Miguel Angel Elías Avalos, a member of Fuerza Popular, has presented a bill that seeks to regulate the taxi service provided by various platforms such as Uber, Taxibeat, Easytaxi, Cabify and their Peruvian clones, such as the Gaima App. The initiative has generated suspicion and raised controversy among lawyers in the sector.
Bill 1505/2016-CR seeks to establish a series of requirements to be met, including not picking up street passengers that are not registered for the service, issuing payment vouchers, as well as having mechanisms to identify the vehicle and the route to be followed, among other regulations.

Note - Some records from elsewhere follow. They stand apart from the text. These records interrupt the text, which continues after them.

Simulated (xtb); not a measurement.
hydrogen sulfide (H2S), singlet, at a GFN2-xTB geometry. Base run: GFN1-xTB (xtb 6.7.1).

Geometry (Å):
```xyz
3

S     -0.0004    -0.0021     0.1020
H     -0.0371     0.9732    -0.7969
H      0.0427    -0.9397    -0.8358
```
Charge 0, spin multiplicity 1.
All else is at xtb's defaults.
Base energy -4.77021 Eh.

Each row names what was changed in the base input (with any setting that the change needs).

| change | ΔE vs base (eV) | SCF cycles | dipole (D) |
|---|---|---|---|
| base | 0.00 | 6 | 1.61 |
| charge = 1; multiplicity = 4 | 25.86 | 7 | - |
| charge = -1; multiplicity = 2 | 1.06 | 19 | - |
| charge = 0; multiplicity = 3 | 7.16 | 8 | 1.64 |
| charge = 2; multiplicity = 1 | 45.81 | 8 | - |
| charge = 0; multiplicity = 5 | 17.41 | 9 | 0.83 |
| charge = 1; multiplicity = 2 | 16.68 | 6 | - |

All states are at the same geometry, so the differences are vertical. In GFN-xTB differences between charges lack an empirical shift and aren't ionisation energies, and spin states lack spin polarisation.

It also would require that the service provider has at least one local administrative office while proposing the creation of a Mandatory Register of Technology Platforms for the Private Transportation service. This list would register all of the companies that wish to provide their service in Peru.
There are some who have expressed disapproval of the proposal: In the view of Mario Zúñiga Professor at the University of Lima, it is an example of “out of date regulation” and comes from a place of “ignorance of the collaborative economy”.
“Forcing regulation without understanding the dynamics will only backtrack us,” said Erick Iriarte of the Iriarte & Asociados studio. The project, he adds, does not focus on the main problem, which could be the treatment of private user data on that platform, but rather attempts to regulate a digital reality “that is unknown” and tries to propose territorial schemes for something based on a non-territorial digital environment.